Discrimination legalised in Britain - GulfToday

Discrimination legalised in Britain

Boris Johnson

Boris Johnson speaks during a debate at the Parliament. Reuters

The Nationality and Borders Bill, passed in the House of Commons, enables the government to withdraw citizenship to a person without informing him or her. The six million minorities living in Britain, and majority of whom hold dual passports, fear that they would become more vulnerable, and they will become victims of discrimination in a legal manner. The government earlier had the power to withdraw nationality but after notifying the affected person.

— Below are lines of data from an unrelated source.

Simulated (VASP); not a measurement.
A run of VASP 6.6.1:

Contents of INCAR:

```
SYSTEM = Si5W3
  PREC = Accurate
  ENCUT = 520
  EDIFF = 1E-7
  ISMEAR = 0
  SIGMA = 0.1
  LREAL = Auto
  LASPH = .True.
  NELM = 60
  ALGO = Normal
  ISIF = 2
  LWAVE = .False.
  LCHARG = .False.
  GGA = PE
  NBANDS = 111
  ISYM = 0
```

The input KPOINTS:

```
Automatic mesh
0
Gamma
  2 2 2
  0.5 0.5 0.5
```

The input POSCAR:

It would seem that the Conservative government of Prime Minister Boris Johnson is keen to move away from the liberal policy that Britain had adopted since the end of Second World, slowly turning the country into a multi-ethnic, multi-lingual and multi-religious society. Of course, the situation was never as rosy as it was in principle. There was snobbery and plain racism at work in the real world, but it was possible to protest in the name of British law and jurisprudence.

The government is likely to argue that the law was not intended against law-abiding citizens but against those who break the law and spread discontent. The argument, however, does not hold good because a white Briton in the country and who does not hold dual passports cannot be pushed out with the help of this law.  It means that there is a subtle, and perhaps not-so-subtle differentiating line between the native-born and the naturalised citizen on the one hand, and persons who belong to other ethnic and religious groups. Up till now, Muslims of different nationalities but living in Britain as citizens, were identified as Britons. It did not matter whether they were Somalians or Arabs or South Asians. This was especially so with many Britain-born Muslims who went off to join the Daesh in Syria, and many of whom came back after disillusionment set in. And Britain accepted them because they were British citizens and they cannot be discriminated against. The new law gives the government the power to repatriate British citizens of other nationalities and brings back racism through the front door as it were.

It can also be said that the new law also comes in the wake of Britain’s exit from the European Union (EU), where it would not have to accept people of other nationalities under a common citizenship law. The law is also a reassertion that Britain is a nation on its own, and that it is not obliged to create a comity of nationalities inside its borders. Whatever the scope of the Nationality and Borders Bill, which will now go to the House of Lord’s, where it is likely to be passed as well, it declares loudly and clearly that the old World War One notion of a nation is making a comeback in Britain even as many of the Western European countries are trying to move away from the narrow confines of nationality and nationalism. It must, however, be noted that former communist bloc countries of eastern Europe like Poland and Hungary are asserting the old nationalisms in the face of the trans-nationalism of the EU.

But the new law poses an existential threat to many minorities living in Britain for generations. Many of them might hold the passport of the mother-countries more than half-a-century ago and who belong to the adopted country much more than to the mother-country. The threat that the Nationality and Borders Bill poses is that of pushing them back to a country where they have ceased to belong, and they are being pushed out of a country to which they belong in more than the legal sense.

It would be naive to believe that history progresses onward and there is no sliding back into a past which is not a comfortable zone to most people despite the bouts of nostalgia they experience. But it is a problem for Britain as well. If the migrants of the past century were to migrate out of Britain, then Britain would not only a deserted place but also a desolate one. When Britain threw open its doors to migrants, it did so out of sheer self-interest as much as a catholicity of spirit.